Asian Tour set for record prize money in 2003

Agencies, Kuala Lumpur

Record prize money of US$11.85 million will be on offer for the
2003 Asian PGA Tour, officials announced on Tuesday.

The season begins with this week's $833,000 Okinawa Open, the
first Asian event to be joint-sanctioned with the Japan Tour, and
ends almost 12 months later with the $500,000 Volvo Masters of
Asia in Thailand from December 11-14.

For the fourth year in a row, the tour's flagship event will
be the $1.6 million Johnnie Walker Classic, to be staged at Lake
Karrinyup Golf Club in Perth, Australia from Feb. 13-16.

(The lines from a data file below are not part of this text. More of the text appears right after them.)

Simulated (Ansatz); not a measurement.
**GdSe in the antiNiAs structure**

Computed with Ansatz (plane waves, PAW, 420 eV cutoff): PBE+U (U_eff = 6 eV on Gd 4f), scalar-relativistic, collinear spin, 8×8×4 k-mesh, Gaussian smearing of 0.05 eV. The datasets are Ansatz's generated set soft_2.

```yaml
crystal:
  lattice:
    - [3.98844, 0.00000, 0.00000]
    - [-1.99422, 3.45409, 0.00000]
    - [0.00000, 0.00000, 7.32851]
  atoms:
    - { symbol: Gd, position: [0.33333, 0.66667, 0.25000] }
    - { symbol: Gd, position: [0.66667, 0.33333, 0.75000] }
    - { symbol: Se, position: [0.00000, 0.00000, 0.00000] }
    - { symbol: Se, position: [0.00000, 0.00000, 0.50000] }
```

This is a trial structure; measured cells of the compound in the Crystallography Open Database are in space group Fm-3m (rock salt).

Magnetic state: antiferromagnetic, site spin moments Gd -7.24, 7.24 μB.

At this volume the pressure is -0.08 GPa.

The Johnnie Walker Classic, which South Africa's Retief Goosen
won by eight shots in January, is tri-sanctioned by the Asian
PGA, European and Australasian Tours.

In 2003, the tournament will be sandwiched between two other
events co-sanctioned by the European Tour -- the $900,000
Singapore Masters in late January and the $1.1 million Malaysian
Open from Feb. 20-23.

In all, a minimum of 20 events will be staged in 14 countries
on the 2003 Asian PGA Tour and total prize money is up on last
year's $10.7 million.

"It's a season that promises so much," Ramlan Harun, the Asian
Tour's executive director, said in a statement.

"The prize money is very lucrative but, more importantly, we
have a wonderful spread of events that traverse the region. And
we are extremely confident that more tournaments will be added to
the schedule.

"We are currently in final negotiations with the relevant
associations to bring on board the Thailand Open and Korean Open,
plus the ROC PGA Championship, among others."

Meanwhile in Jacksonville, Florida, the group pushing for
female members at Augusta National took its battle into
cyberspace Tuesday with a Web site that vilifies corporations
whose chief executives belong to the golf club.

"We think it is important for women to know that some of
America's largest corporations maintain a double standard when it
comes to sex discrimination," said Martha Burk, head of the
National Council of Women's Organizations.

The site - www.augustadiscriminates.org - officially was to go
online Tuesday night to coincide with Burk's appearance on HBO's
"Real Sports with Bryant Gumbel."

The main page, headlined "Hall of Hypocrisy," will display
logos of corporations with ties to Augusta.

Each corporate link will show a photo of the chairman or CEO,
the company's diversity statement if it has one, and the goods
and services it provides. A headline proclaims that the company
supports discrimination.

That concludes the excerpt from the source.